The U.S and EU have reached an agreement on a new deal enabling data flows across the Atlantic

Axios' Ashley Gold reports.

Why it matters: After an EU decision struck down a previous arrangement allowing EU- and U.S.-based companies to store and share data despite differing regimes governing data privacy, tech firms stood at risk without a new data deal in place.

Driving the news: President Biden and European Commission President Ursula von der Leyen made the announcement Friday, during the president's trip to Europe. • Though specific details on the deal are still emerging, an agreement means long negotiations over how the U.S. handles the privacy of people’s data from the EU are largely complete.

What they're saying: The new agreement is called the Trans-Atlantic Data Privacy Framework, replacing the previous Privacy Shield agreement, per a fact sheet from the White House. • "For EU individuals, the deal includes new, high-standard commitments regarding the protection of personal data," the statement reads. • "For citizens and companies on both sides of the Atlantic, the deal will enable the continued flow of data that underpins more than $1 trillion in cross-border commerce every year, and will enable businesses of all sizes to compete in each other's markets."

Details: The deal seeks to give Europeans confidence that U.S. intelligence authorities aren't accessing their personal data via technology and information companies. Those concerns have been the main impetus for needing to make a new agreement after various court decisions struck previous deals down.

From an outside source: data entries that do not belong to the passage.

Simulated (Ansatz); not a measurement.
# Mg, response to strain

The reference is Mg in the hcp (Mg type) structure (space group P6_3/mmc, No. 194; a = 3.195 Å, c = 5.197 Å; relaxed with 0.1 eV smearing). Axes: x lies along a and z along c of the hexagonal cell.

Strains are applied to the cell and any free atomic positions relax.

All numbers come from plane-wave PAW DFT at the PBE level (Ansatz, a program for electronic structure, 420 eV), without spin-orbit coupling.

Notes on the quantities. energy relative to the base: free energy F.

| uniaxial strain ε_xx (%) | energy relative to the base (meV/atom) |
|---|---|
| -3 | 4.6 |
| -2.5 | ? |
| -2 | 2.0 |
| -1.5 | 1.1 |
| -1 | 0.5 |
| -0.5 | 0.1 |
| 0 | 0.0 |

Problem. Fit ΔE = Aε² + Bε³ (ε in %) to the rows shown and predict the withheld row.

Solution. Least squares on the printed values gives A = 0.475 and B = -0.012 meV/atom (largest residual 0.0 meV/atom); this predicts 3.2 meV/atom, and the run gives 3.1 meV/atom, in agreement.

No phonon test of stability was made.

The deal includes: • efforts to "strengthen the privacy and civil liberties safeguards governing the U.S. signals intelligence activities," with new oversight procedures; • limited signals intelligence collection to be "undertaken only where necessary to advance legitimate national security objectives, and must not disproportionately impact the protection of individual privacy and civil liberties;" • and the ability for Europeans to contest cases where they feel their data was improperly obtained.